Using Common Threads to Spur Creativity

Writers, when in doubt, use a thread.

That’s what I started out doing a year or so ago, as I often do. I wanted to increase my short story production, and I decided I’d pick a loose thread or theme common to the next few stories I’d write. Three or four ideas for stories sprang from that decision almost right away. As the weeks and months wore on and I feared I was running dry on ideas, I went back to that main theme. I played with tense, tone, point of view and everything else, but kept that common theme alive for those stories.I ran toward it over and over. Like a tall landmark in a strange city to which I could always orient myself while traveling.

And you know what? It worked. Worked so well in fact, that the theme I started with, theater antics, became even tighter, as I set all of the stories in one place. Once I did that, other more nuanced themes occurred almost in their own right. When I put them together, I had a collection of which I am quite proud.

Yes, my friends, Thank You For Ten: Short Fiction About a Little Theater (Published a month ago today!) started off as a decision to use a common thread or vantage point for the next several stories I was writing. The idea of a collection came later; it didn’t just descend from the heavens, believe it or not. At first I just wanted some focus for my fiction writing for a while. Out of that came my first ever self-published book.

Writers have done this probably as long as their have been writers, but that’s because it works so well. Collections of stories about cats, a hometown, a single family. Choosing such themes can initiate great creativity. Many minds are wired to be more productive when they can focus on a single item or two, and launch from there. That’s why themes work so well, for readers and writers.

Yet what if you don’t want to produce a collection like mine? Can you still make use of themes and threads? Without a doubt. I’ve been doing it for years before Thank You for Ten came along.

Many times I’ve established themes and commonalities as a beacon to myself, and then written a few stories to fit them; these are not collections, but merely stand alone stories that posses a similar common component. It’s not always as obvious as Thank You for Ten, and in fact often it isn’t. Many times the theme I’ve used is known only to myself. You can use the same tactic for your stand alone stories.

For example,you could decide that in August, all of your short fiction will will demonstrate doubt. You ask, “Whose doubt? Doubt of what?” Exactly! It’s wide open. An astute reader may catch the theme, if they happen to read all of the stories in one sitting. But if you are just using “doubt” as a catalyst to write several stand alone stories, nobody has to know you used a theme unless you want them too.

Then again, themes can also be specific. You might tell yourself that in the next five stories you write, the character will get lost while driving somewhere. More concrete, but certainly not confined to only a single narrative.

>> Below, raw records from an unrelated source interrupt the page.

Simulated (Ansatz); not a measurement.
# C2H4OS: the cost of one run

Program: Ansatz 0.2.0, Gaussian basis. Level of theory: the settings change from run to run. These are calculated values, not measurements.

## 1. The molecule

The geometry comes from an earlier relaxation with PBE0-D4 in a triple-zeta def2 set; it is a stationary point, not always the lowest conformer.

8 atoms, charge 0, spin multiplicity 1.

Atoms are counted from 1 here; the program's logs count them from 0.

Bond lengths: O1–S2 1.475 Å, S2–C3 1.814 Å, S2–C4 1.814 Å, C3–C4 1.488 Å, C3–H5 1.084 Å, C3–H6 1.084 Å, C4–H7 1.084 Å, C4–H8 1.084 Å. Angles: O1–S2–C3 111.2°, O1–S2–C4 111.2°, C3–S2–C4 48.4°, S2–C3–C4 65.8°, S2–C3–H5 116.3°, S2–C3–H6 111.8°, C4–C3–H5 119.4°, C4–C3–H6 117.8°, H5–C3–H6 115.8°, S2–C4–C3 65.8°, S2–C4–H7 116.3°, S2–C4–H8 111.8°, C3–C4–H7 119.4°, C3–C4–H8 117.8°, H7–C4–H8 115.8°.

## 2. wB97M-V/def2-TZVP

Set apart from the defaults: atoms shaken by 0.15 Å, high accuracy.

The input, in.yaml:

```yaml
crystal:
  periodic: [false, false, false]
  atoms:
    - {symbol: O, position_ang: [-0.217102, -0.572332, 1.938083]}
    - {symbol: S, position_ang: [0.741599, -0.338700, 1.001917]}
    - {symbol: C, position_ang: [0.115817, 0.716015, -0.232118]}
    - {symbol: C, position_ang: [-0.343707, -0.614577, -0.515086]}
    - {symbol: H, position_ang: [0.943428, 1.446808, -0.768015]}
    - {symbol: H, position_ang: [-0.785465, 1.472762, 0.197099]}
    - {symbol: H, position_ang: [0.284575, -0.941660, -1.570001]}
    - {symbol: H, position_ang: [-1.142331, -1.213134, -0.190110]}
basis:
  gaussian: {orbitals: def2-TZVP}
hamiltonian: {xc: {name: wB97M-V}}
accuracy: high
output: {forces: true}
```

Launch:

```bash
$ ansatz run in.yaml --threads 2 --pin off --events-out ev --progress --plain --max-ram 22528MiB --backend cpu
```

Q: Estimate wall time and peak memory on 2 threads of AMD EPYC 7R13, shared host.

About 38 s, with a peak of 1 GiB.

Then of course you can tell the same exact story from a different point of view each time.

The best part about using a thread outside of a planned collection, is that in pursuing it you often get ideas for stories that don’t connect at all to said theme. And behold, you’ve got more writing to do.

Threads then, are a bit like writing prompts, but broader. Less specific. Yet they achieve the same purpose; inspiring possibilities within your fiction, and motivating you to write even more often. And writing more often is a thread all writers would love to run through their day, I would think.